The Olympic Games. It is the single biggest sporting event in the world. The name alone demands respect. Most people have childhood dreams of attending the Olympics, but few actually get the chance to go. Those dreams are coming true for 30 students in GW’s School of Business and Public Management.
Thirty students studying tourism and sports management are headed to Sydney, Australia Sept. 12 for a behind-the-scenes analysis of the Olympic Games. The 10-day trip is part of Professor Lisa Delpy Neirotti’s course, 2000 Summer Olympic Experience in Sydney, Australia: Behind the Scenes.
Attending the Olympic Games and being exposed to the people who are intricately involved in this mega-event will provide students with an ideal learning experience, said Delpy Neirotti, an associate professor of Tourism and Sports Management. It not only will reinforce material learned in the classroom, but it will allow students to network and make valuable connections for the future.
The goal of the course is for students to acquire an understanding of what producing the world’s largest sporting event entails. In Sydney students will meet with top executives from the International Olympic Committee, the U.S. Olympic Committee, the Sydney Olympic Committee, corporate sponsors such as Coca-Cola, IBM, Xerox and Visa, and Olympic athletes. Students will study the organizational and financial requirements involved in hosting the Games, and will conduct on-site market research related to spectator spending, satisfaction and sponsor recall, Neirotti said.

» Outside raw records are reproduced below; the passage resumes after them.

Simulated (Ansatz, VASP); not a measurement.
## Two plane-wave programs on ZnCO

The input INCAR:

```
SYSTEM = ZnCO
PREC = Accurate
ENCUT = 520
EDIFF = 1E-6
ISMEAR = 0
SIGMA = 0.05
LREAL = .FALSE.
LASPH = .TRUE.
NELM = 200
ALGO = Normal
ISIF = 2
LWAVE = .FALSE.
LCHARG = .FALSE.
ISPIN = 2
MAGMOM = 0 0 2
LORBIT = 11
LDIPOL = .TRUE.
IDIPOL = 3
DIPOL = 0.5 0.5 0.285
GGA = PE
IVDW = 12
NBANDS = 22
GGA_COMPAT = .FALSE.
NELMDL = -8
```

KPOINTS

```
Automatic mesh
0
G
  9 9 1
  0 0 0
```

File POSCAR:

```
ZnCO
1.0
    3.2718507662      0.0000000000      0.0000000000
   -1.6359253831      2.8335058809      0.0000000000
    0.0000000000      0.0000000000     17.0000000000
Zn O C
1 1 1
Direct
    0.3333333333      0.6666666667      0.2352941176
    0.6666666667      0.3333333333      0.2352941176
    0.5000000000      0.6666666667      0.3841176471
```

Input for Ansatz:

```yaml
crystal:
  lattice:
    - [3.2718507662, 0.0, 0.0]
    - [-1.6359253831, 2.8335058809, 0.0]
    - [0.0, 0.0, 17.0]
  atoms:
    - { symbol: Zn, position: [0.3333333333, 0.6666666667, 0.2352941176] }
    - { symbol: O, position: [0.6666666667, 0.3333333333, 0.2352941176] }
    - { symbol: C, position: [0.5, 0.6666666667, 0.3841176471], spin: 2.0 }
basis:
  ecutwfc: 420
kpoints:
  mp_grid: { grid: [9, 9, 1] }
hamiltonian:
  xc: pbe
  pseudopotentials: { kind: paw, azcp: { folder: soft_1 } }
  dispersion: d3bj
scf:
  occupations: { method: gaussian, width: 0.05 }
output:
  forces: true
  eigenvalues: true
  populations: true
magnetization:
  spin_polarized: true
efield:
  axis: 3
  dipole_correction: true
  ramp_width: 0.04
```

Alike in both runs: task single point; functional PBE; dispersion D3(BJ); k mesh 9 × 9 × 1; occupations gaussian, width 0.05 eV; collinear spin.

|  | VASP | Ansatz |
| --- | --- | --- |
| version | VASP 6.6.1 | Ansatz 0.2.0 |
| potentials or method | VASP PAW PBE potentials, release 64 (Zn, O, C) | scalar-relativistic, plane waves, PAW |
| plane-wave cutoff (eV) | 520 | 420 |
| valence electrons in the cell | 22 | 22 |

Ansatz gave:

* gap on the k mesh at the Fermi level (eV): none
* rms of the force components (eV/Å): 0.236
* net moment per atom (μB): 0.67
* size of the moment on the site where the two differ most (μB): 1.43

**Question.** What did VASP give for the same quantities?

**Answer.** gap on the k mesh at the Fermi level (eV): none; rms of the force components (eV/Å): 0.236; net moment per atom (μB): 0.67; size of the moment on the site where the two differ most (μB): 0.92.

It is important to get students to understand how large an event the Olympics is and the impact on the host city, country, for corporations, sponsors and variety of professions required to host the games, Neirotti said. Everyone dreams about going to Olympics or being an athlete and now they are being a part of it all.
Students registered for the class on a first-come-first-serve basis, and a waiting list for the class started more than a year and a half ago. Each of the 30 students on the trip must pay $1,850 for airfare, $500 for lodging and anything additional for other purchases, including food, souvenirs and tickets to sporting events that range from $20 to $300.
Neirotti’s students prepared throughout the summer for the trip. They downloaded reading material and assignments for the class using Prometheus and will write a term appear about what they learned after they return from Sydney.
Taking students to the Olympic Games has been a GW tradition since 1992. Neirotti took business students to Nagano in 1998, Atlanta in 1996, Lillehammer in 1994 and Barcelona in 1992.
Neirotti said her most memorable moment at the Olympics occurred in Barcelona. She was walking down the main drag in Barcelona and she heard someone call out her name. To her surprise Neirotti turned around and saw all of her students at a sidewalk caf? eating, drinking and hanging out with the U.S. basketball team.
The biggest challenge of the Olympic trips is being at the whim of many different people, Neirotti said.
The big word is flexibility, Neirotti said. You have to just go with the flow.
Neirotti serves as a consultant to CNN and the Baltimore-Washington Regional 2012 Olympic Games Coalition. The coalition is bidding for the Baltimore-Washington region to be the host of the 2012 Olympic games.
D.C. is the perfect location because it meets all the criteria, Neirotti said. It has beautiful landscapes and vistas, there is a good transportation system, the city is used to visitors and we already have the security with the president here.
The 2000 Olympic Games take place in Sydney Sept. 15 to Oct. 1.